John Blackford Van Meter was an American clergyman and educator.
Background
Van Meter was born on September 6, 1842, in Philadelphia, Pennsylvania. His father was Thomas Hurley Van Meter, of Dutch descent, and his mother, Johnetta (Blackford) Van Meter, whose ancestors were English and French.
When the boy was about four years old, his father died, and some years later the family removed to Baltimore, Maryland.
Education
Van Meter was graduated in 1859, from the Male Central High School (later Baltimore City College). In recognition of his scholarly and other achievements, several institutions later granted him honorary degrees.
Career
For several years, Van Meter taught in the public schools of Baltimore, and during 1868-69, was principal of the Male Academic and Female Collegiate Institute at Westminster, a Methodist institution. He began preaching in the Methodist Episcopal Church in 1864, and was ordained deacon in 1866 and elder in 1868. He had charge of circuits in Maryland and Pennsylvania (1864 - 68), and later held pastorates in Washington, D. C. , Plainfield, New Jersey, and Baltimore.
For ten years (1872 - 81), he was a chaplain in the United States Navy, being for a time stationed at the naval academy at Annapolis. He resigned the position to take charge of the Huntington Avenue Methodist Episcopal Church in Baltimore. There he was closely associated with John Franklin Goucher, pastor of the First Methodist Church, in the founding of the Woman's College of Baltimore (later Goucher College). Though the institution came into existence under the auspices of the Baltimore Conference of the Methodist Episcopal Church, the success of the undertaking was largely due to the efforts of these two men.

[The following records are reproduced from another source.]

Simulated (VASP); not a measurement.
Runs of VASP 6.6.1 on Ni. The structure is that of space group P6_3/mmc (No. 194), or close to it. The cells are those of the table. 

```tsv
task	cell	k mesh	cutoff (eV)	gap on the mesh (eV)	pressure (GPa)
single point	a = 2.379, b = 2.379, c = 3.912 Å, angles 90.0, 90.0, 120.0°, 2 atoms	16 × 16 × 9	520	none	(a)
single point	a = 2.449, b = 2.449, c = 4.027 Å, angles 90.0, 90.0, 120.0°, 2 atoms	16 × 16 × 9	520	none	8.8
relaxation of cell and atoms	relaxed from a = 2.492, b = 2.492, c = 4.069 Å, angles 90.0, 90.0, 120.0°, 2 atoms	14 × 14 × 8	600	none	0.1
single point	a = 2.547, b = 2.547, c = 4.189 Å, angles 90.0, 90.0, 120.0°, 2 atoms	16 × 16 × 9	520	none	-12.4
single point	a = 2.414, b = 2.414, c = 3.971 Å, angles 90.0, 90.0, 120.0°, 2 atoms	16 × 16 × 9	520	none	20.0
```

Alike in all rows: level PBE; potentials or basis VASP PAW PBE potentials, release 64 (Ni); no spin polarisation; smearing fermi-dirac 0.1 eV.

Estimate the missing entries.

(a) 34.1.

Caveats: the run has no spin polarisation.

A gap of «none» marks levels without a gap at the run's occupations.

From 1882 to 1885, Van Meter was a member of the publishing committee of the Baltimore Methodist, through which was carried on the campaign for funds for the college. He was a member of all important committees of the Conference connected with its founding and of the board of trustees (1885-88, 1914 - 30). In 1888, when the college was opened, he was appointed a professor of psychology, ethics, and the Bible, the first member of the faculty to be named. In 1914, he was retired with the rank of professor emeritus.
He was dean of the college from 1892 to 1910 and acting president from 1911 to 1913. But, as President Goucher was frequently absent for long periods, Van Meter was the real administrator of the institution during much of his connection with it. Van Meter largely shaped and maintained the educational policy of the college, a pioneer in the modern educational movement for women in the South, and who placed it among the best colleges of the country. It is a tribute to his zeal and ability that, though the college was practically bankrupt in 1911 when he became acting head, its high scholastic standards were intact.
Van Meter died in Baltimore in 1930.
Achievements
Personality
On the intellectual and spiritual ideals of its students, Van Meter also exerted much influence. He was kindly, delightfully humorous, and so broadly tolerant as to be subjected to criticism for religious heresy.
Connections
On December 19, 1866, Van Meter married Lucinda Cassell of Westminster, Maryland, by whom he had two daughters.